I guess if we weren’t so pressed for time (no more staining in November!) to get this project completed, we would have opened more cans to see if they were all gray, taken the 3 seconds to see the bases were labeled differently, or freakin’ tested it on a piece of scrap wood! Coulda shoulda woulda.
The next 5-6 months the deck will probably be covered in snow, so we’ll see how I feel once spring time rolls around. Hopefully the warm weather will make me forget about this feeling and I’ll get excited again about decorating the deck.
Monday, November 9, 2015
I recently received a comment on our porch reveal asking what our deck looks like. I admit I’ve been bad about sharing the updates back there. Back in the day, I outlined the “zones” I wanted to create, and I’m happy to report not much has changed and we even purchased all the large items we didn’t have. You may have noticed these in the drone flyover post.
And, my original “zone” plan:
We bought a dining set as well as a sectional and a coffee table. Both are from Target. The dining set is the Threshold Holden 6-Piece Metal/Wicker Rectangular Patio Dining Furniture Set. We also bought a navy blue umbrella and granite base (seen here, but no longer available on the website).
The sectional is the Threshold Heatherstone Wicker set with 5 sections with a faux stone coffee table (similar to this set).

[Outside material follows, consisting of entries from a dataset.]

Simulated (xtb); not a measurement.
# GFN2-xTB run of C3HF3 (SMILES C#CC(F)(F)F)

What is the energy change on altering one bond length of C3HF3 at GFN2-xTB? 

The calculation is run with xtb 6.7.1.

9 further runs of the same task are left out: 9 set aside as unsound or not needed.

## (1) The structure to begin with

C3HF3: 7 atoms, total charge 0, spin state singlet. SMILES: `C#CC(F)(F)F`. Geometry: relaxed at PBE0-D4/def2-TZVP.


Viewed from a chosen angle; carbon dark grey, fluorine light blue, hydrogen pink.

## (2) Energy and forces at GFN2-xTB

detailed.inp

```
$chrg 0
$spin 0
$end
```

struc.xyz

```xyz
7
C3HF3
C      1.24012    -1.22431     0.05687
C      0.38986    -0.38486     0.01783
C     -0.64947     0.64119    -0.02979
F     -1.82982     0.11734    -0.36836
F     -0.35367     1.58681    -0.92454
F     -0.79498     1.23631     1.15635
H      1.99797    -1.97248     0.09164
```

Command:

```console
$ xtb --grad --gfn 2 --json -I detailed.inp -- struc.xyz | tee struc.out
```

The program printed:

Since the weather is crappy more often than not, I don’t leave any of the cushions out full time. So, instead of the “food set-up zone” I imagined, we opted for a storage container. It’s fine because we actually have larger parties than the deck alone could handle, so our food tables are set-up down in the driveway with the eating areas. With all the sectional cushions, dining chair cushions and extra pillows, the storage container alone couldn’t hold everything so we also picked up the Ikea TOSTERÖ for $20 and it’s held up surprisingly really well. I leave it on top of the storage bin during the nice weather months and then we toss it in the attic of the garage during winter.
I still plan to add string lights, which we already own from our wedding reception, but Mike and I have to build some supports, which I plan to make semi-permanent so that we’re more likely to use the lights if the supports are always there! Since we’re 5 minutes away from snow here, this will be a project for next spring.
But, before the snow hits (and with the freaky 75 degree weather we’re experiencing right now), we wanted to re-stain the deck. We finished most of it yesterday, but we still have touch-ups and a few sections along the sides to complete, but I’ll be back later to share. We had a huge hiccup happen, (one word: mistint), and I’m still not sure how I feel about it now. Hopefully later this week we can add the furniture back on and feel a little better!
Monday, October 26, 2015
Before we left though, Mike bought an SJCAM (a cheapy GoPro) to get some shots while we were doing all the fun things down in Mexico (we went scuba diving and Mike got the coolest sea turtle video!!). We decided it would be cool to hook it up to the drone Mike bought on Craigslist last year, (because why not?!) and do a flyover of the house.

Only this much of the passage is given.